In the instant case there is no such showing. On the contrary, the situation of the parties has changed through death of the personal defendant below and the justice of the peace who rendered the judgment.
In the circuit court it was sought through the depositions of McClellan and Mann (who heard Marshall testify on June 19, 1933) to establish Marshall's contention that the writing relied upon by appellee was not, in fact, a contract, because finality of the agreement depended upon Mann's approval.

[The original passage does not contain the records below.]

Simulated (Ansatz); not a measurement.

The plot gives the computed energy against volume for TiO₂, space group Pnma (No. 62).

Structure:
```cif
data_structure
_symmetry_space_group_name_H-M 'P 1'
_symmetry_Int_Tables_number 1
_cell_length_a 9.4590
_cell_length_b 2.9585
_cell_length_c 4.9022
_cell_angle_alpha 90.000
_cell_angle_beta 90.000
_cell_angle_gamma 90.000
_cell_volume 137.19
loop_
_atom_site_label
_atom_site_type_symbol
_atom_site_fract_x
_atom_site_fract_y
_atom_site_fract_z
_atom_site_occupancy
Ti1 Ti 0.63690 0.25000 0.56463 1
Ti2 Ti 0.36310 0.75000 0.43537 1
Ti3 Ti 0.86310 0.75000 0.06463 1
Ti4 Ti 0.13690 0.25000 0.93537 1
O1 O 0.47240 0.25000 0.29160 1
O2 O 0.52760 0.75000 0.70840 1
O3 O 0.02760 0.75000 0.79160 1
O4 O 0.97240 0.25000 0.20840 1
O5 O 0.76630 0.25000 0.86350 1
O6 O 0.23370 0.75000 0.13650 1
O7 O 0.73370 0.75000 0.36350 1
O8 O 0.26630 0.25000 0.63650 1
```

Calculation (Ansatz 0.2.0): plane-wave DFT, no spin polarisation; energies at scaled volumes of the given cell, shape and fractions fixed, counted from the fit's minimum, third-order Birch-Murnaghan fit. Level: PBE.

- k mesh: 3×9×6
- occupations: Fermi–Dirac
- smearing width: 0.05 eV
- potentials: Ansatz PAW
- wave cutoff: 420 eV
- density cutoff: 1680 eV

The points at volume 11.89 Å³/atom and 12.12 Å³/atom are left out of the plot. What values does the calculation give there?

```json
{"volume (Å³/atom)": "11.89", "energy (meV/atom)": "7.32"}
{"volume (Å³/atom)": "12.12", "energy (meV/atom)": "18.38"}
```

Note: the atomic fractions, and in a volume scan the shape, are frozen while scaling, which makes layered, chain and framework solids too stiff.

The trial court assumed that such testimony was incompetent under the rule that parol testimony is not admissible to vary the terms of a written contract. While this is the law, it does not necessarily apply here, for if appellant's construction of the transaction is correct, no contract was entered into. A late decision to that effect is Dodson v. Wade, 193 Ark. 534, 101 S.W.2d 182, the, holding in substance being that "Where there is a written contract in which ambiguities do not appear, oral evidence is inadmissible to contradict, vary or add to its terms, but this rule applies only to contracts which have been fully executed and finally consummated."
In spite of errors of which appellant might have taken advantage if the appeal had been perfected and prosecuted within a reasonable period, we are of the opinion that the delay was an injustice to which the appellee should not have been subjected. A jury in circuit *Page 809 court returned a verdict for appellee, and since the effect of affirming the judgment rendered on that verdict is the same as though the appeal from the justice of the peace court had been dismissed, such judgment is accordingly affirmed.